I was working in Python and created an example of how we can generalize the usual sumList
function to sum any arbitrary list of lists:
def sumList(xs):
if xs==[]:
return 0
else:
return xs[0]+sumList(xs[1:])
And in Haskell:
sumList [] = 0
sumList (x:xs) = x + sumList xs
def sumList2(xs):
if xs==[]:
return 0
elif isinstance(xs,int):
return xs
else:
return sumList2(xs[0])+sumList2(xs[1:])
But the following Haskell code throws a compiler error in the type inference:
sumList [] = 0
sumList (x:xs) = sumList x + sumList xs
sumList x = x
<interactive>:2:38: error:
• Couldn't match expected type ‘t’ with actual type ‘[t]’
‘t’ is a rigid type variable bound by
the inferred type of sumList :: t -> [t]
at <interactive>:(1,1)-(3,13)
• In the first argument of ‘sumList’, namely ‘xs’
In the second argument of ‘(+)’, namely ‘sumList xs’
In the expression: sumList x + sumList xs
• Relevant bindings include
xs :: [t] (bound at <interactive>:2:12)
x :: t (bound at <interactive>:2:10)
sumList :: t -> [t] (bound at <interactive>:1:1)

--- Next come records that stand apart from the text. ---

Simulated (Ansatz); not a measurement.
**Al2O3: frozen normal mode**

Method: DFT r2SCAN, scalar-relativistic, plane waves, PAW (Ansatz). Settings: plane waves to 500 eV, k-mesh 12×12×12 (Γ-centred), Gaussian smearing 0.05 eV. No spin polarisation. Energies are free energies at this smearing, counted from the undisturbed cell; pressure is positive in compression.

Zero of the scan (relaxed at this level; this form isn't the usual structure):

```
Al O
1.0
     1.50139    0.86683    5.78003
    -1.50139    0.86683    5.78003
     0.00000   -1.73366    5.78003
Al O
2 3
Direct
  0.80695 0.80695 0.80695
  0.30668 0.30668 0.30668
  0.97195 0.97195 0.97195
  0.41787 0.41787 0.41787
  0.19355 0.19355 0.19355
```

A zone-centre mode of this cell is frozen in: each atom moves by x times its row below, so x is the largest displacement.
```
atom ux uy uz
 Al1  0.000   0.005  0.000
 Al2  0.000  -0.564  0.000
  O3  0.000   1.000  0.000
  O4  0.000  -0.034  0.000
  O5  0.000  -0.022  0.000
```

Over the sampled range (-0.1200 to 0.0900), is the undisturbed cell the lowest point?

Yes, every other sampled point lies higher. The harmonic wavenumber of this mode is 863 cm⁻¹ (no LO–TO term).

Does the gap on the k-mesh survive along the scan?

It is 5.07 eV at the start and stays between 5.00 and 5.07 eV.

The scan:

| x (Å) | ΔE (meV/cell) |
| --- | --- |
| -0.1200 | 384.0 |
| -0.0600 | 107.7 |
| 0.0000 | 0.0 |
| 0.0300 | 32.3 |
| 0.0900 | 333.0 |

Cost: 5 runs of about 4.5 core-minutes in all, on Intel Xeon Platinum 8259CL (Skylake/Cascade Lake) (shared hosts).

I am using IHaskell, for what I understand, when using sumlist [] = 0
as pattern matching, Haskell inferrs that sumList :: [a] -> number
, but then when I pass sumList
x
in the next line, x
is the head of the list, so sumList :: a -> number
, so it gets an absurd. What I figured is that I need to match the case where the input is a list and do the 2 first lines, and then the case where the input is an integer and do the last line, but I cannot figure out how to do it.
I am trying to create a sum type of Either Int [a]
, but I don't know if that is the better answer, because I want to let the compiler figure out everything related to types (ultimately I will write the type definition, but my initial thesis is that contrary to popular belief, it is possible to do quick experimentation in Haskell, and so that means to not be concerned with types in the first stage of programing). Note the shortcomings of the for loop, it would be very difficult or impossible to generalize the sum of the list using for loops, because of the linearity of the loop, I think it is a very compelling argument for the scaling of machine learning software.
Int
, [Int]
, [[Int]]
, and so on are different types, and the type of a function is chosen at the moment it's called. If we expect our function to return an Int
, and we have the two clauses
sumList (x:xs) = {- does not matter what goes here -}
sumList x = x
then we're guaranteed that no matter which input type we choose, we have a type error. If we choose Int
, then the first clause is an error because x:xs
can only match lists; if we choose any list type, then the second clause is an error because it does not return an Int
.
However, not all is lost. One thing we can do is split these two clauses into separate functions that happen to share a name using type classes.
class Sums a where sums :: a -> Int
instance Sums Int where sums x = x
instance Sums a => Sums [a] where
sums [] = 0
sums (x:xs) = sums x + sums xs
Now when we call sums
, we are never calling a function that has both clauses; instead, we are asking the compiler to call one or the other of these functions depending on which concrete type was chosen. The line
sums (x:xs) = sums x + sums xs
may look suspicious, since we know that x
and xs
do not have the same type. But we are rescued by the fact that these are not calling the same sums
function! Again, the type of a function is chosen at the moment it's called, and here there are two different calls that may choose two different types, at which point the compiler will choose different functions to call.
The other option we have is to make a new type. The trouble with Int
, [Int]
, [[Int]]
, and so on being different types is that this means we must statically know how deeply nested a list is. If we don't know that, then we need a type that can express the fact that its nesting depth is only known dynamically, and which tracks the data it needs to know to determine how deep that nesting is. One way to do so would be:
data DynList a = NotNested a | Nested [DynList a]
sumDynList :: DynList Int -> Int
sumDynList (NotNested x) = x
sumDynList (Nested []) = 0
sumDynList (Nested (x:xs)) = sumDynList x + sumDynList (Nested xs)
I've written this to match as closely as possible your original code, but in reality I'd probably write the nested case this way:
sumDynList (NotNested x) = x
sumDynList (Nested xs) = sum (map sumDynList xs)
This particular type allows different amounts of nesting at different points in the data structure. If the intent is instead that there is a single nesting depth, and all list elements have that same depth, then we need a slightly more advanced technique.
data SharedDepthList a = Depth0 a | Deeper (SharedDepthList [a])
sumSharedDepthList :: SharedDepthList Int -> Int
sumSharedDepthList = go id where
go :: (a -> Int) -> SharedDepthList a -> Int
go f (Depth0 x) = f x
go f (Deeper xs) = go (sum . map f) xs
I think mostly I do not recommend this. Data structures with this much precision about the allowed possible values get quite unwieldy in practice.